Tuesday, September 17, 2013

Dead Man's Boogie

Horror music is a tricky beast. Ironically, much like Christian music it is judged whether or not it belongs under the genre umbrella by its lyrical content and presentation, rather than the style of music it actually employs. A band could be shredding on electric guitars or using an accordion and ukulele, but they're both potentially horror music.

Man, I am SO sick of the bubblegum pop scene.

For most folks, all you need is a death metal sound, grotesque masks, and loads of obscenities, and you're considered horror music. I'm not dissing on such acts, but my musical tastes don't skew the same way. I like my audio entertainment to be quick, light, and sometimes sardonic. I like unusual or old-fashioned instrumentation. I like themes and visuals that fit my favorite kinds of horror movies. Basically the scary, the silly, and the sublimely cheesy, which of course is what we're all about here at the Drive-in. So, this is an informal discussion about my favorite horror bands. They might be punk, or folk, or possibly even symphonic, but they all have one thing in common: an obvious love for horror movies and monsters both good and bad. I'm not going to spend time on older outfits like The Ghastly Ones or The Misfits, everyone knows what they've contributed to the genre. I'm just cherry-picking my favorite acts making the kind of music that goes well with a ghost story, a horror flick, or trick-or-treating. 

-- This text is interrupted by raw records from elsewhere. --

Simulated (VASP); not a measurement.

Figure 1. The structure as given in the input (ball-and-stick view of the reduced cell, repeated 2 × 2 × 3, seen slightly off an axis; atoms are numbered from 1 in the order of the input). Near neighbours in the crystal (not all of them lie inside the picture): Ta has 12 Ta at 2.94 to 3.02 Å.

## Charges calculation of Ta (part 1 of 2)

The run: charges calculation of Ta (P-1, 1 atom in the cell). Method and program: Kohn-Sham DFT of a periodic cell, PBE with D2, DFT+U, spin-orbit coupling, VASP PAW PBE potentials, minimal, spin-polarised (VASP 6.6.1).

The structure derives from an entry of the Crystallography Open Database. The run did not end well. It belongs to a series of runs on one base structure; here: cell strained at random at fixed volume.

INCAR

First up: Creature Feature

A two-man project from Los Angeles, Creature Feature refuses to be thematically tied to any one thing. Their debut album The Greatest Show Unearthed contains references to Romero zombie films, alien abduction tales, serial killers, The Twilight Zone television series, and most impressively, author and illustrator Edward Gorey, whose darkly humorous alphabet poem "The Gashlycrumb Tinies" is the obvious inspiration for the song in the video above, titled "A Gorey Demise". Curtis Rx and his partner in crime Erik X give us a bizarre annual gathering of ghouls and beasties who sing the previous year's obituaries, starting with A and ending with Z. It's a punchy mix of guitar and gravelly voices, punctuated by that catchy chorus. And it's educational! Be sure to check out Curtis' other project Rufus Rex

The Scarring Party brand themselves as an "end-timey" quartet. What's most engaging about this Milwaukee-based gang's music isn't the number of antique instruments they put to use or the talent with which they wield them. It's the way that the lyricist's words conjure up such vivid mental images. Particularly on their first full-length Come Away From the Light, the singer's tongue-twisting stories do an excellent job of putting out the vibe. Which seems to be "we're all going to die soon." Listen to "No More Room" and drink in the artistic phrases like the opener "She's got oxblood boots and a carney's laugh, silver spoon with a razor edge..."

Next: Calabrese

I can understand that this horrorpunk trio wants to blaze their own trail, but there's just no escaping it: Calabrese are heirs to the Misfits' throne. Rising out of Phoenix, AZ like a... um, phoenix, Bobby, Davey, and Jimmy Calabrese (yes, their actual name) are setting a new standard for hard-hitting goth-abilly hooks and screeching riffs. These guys are the perfect marriage of music and presentation, with everything they do revolving around the legacy of bad "B" movies. They know their horror history and it shows. Watch the official vid for "Voices of the Dead" above and set aside the money for all their albums, because you will be wanting them. And with titles like 13 Halloweens and The Traveling Vampire Show, why wouldn't you?

Finally: Jill Tracy

I've decided to slow things down a bit, and who better to contemplate with than Jill Tracy? A ridiculously talented jack-o-lantern of all trades from San Francisco, Tracy has a strange but incredibly effective composing technique that she calls "spontaneous musical combustion". Basically, she will spend time in odd or downright creepy locales such as cemeteries and abandoned asylums, and wait for inspiration to strike. It's paid off so far. Miss Tracy's music is rich in ear candy and even more delicious in its narrative structure. You've probably heard "Evil Night Together" posted above; it's been used in the soundtracks of several film and television favorites, including Dexter. She's also composed a complete score for the 1922 masterpiece Nosferatu, and she is the first musician in history to receive a grant from the Mutter Museum in Philadelphia, where she is busy working on her next album. If you're looking for an artist who can give you the shivers in a decidedly more subtle fashion, spend some time with Jill. 

This list is by no means exhaustive, there are several great horror bands and artists doing their thing. Some honorable mentions include Harley Poe, The Marshmallow Ghosts, Clockwork Quartet, Aaron Stoquert, Mad Tea Party, Voltaire, Kristen Lawrence, and Midnight Syndicate. If you're tired of horror music being nothing but a seemingly endless wave of heavy metal sub-genres, then I heartily recommend any and every act listed here.